Zatik consiglia:
Iniziativa Culturale:



AZG Armenian Daily 26/03/2008
Turkey- UN security council candidate for 2009-2010 Turkey is a candidate for a non-permanent seat on the U.N. Security Council for 2009-10. There were about 60 founding members and 30 newly independent states when Turkey was a non-permanent member of the Security Council in 1951-52,1954-55 and 1961. Today, the U.N.
has 192 member states and membership to the Security Council is more omplicated. Austria and Iceland are the other two candidates in the same group with Turkey. Iceland has never been a member, yet is a handicap for us; besides, these countries may get European and North
American support, which will make membership a bit more difficult for us. However the odds can be overcome if the government meets the candidacy requirements adequately.

The current approach, though, gives the impression that the government regards the membership as a matter of prestige rather than of being a responsible international actor. Lobbying activities conducted in countries that will vote in the upcoming General Assembly this autumn give a feeling that Turkey considers the issue from a purely bilateral perspective, as though being selected to the Security Council is one thing and compliance with U.N. principles is something else.

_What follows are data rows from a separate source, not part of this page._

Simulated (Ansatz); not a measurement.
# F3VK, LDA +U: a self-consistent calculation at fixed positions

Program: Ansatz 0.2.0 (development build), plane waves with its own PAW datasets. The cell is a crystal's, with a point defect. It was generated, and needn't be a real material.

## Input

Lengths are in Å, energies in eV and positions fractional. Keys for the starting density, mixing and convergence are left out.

Bilateral endeavors versus multilateral failures

Turkey is on the way to becoming a new donor country as its foreign aid record is becoming meaningful.
Contributions in cash and in kind are gradually mounting up through the Turkish International Cooperation and Development Agency (TIKA) and other sources. The figure for 2006 stands at around $1 billion. Although there are no clear-cut statistics about donations, Turkey makes quite a name for itself.

However, the system is closely based on bilateralism.
What is critical here is that the government is having difficulty matching these lobbying activities with its international obligations within the U.N. system. Let me give you four key examples:

The international community describes the human sufferings taking place for years in Darfur as genocide, with the exception of Khartoum, its faithful oil customer Beijing and Ankara! Indeed Prime Minister Recep Tayyip Erdogan, in a trip to Sudan in 2005, said the massacres of African Muslims were not genocide.

And Sudanese President Omar al-Bashir,who is boycotted internationally, recently had a red-carpet reception in Ankara. How on earth can countries of Africa forget such arrogance while we lobby the
U.N. General Assembly for a vote in our favor? Secondly, despite promises made since 2004, Turkey still has not ratified the Rome Statute of the U.N. International Criminal Court

(ICC) by saying cases would possibly be filed in the ICC against Turkish military commanders as part of counter-terrorism efforts. A very influential international non-governmental coalition there will lobby for the approval of the Rome Statute.

Thirdly, Turkey has not ratified the Kyoto Protocol, a U.N. initiative to stop climate change. Its involvement in the meetings for a post-Kyoto agreement that will take effect after 2012 was quite

low-key. By and large the government falls short of showing interest in environmental issues, contrary to the rising awareness and concern of the international community.

And the Human Rights record of Turkey is the fourth handicap. Evidently, Turkey is having a hard time complying with the requirements of the International Labor Organization (ILO)
conventions as well as the U.N. Human Rights conventions.Turkey's track record is not so bright on the issues that the international community is very sensitive about, such as refugees and internally

displaced persons. The most startling example here is the extremely harsh attitude the government adopted against the Iraqi refugees who were trying to hold on to their lives

In fact, the government's problematic multilateralism is quite similar to the approach of the oil-rich Middle Eastern governments toward the U.N. and international organizations, regarded as the fifth columns of the hostile West, thus undermining them.

It is in fact not easy to act "international," despite pretensions to becoming a central actor in world affairs. In order to deserve to have a seat on the U.N. Security Council, Turkey has to say "better

to lose the saddle than the horse," adopt proactive pro-U.N. policies and complete half-finished works in the course of this year.

Executive Director
European Armenian Federation
Avenue de la Renaissance 10
Tel : +32 2 732 70 26
Fax: +32 2 732 70 27
Web: http://www.eafjd.orgì^


Il sito è curato dall'Arch. Vahé Vartanian e dal Dott. Enzo Mainardi;
© Zatik - Powered by Akmé S.r.l.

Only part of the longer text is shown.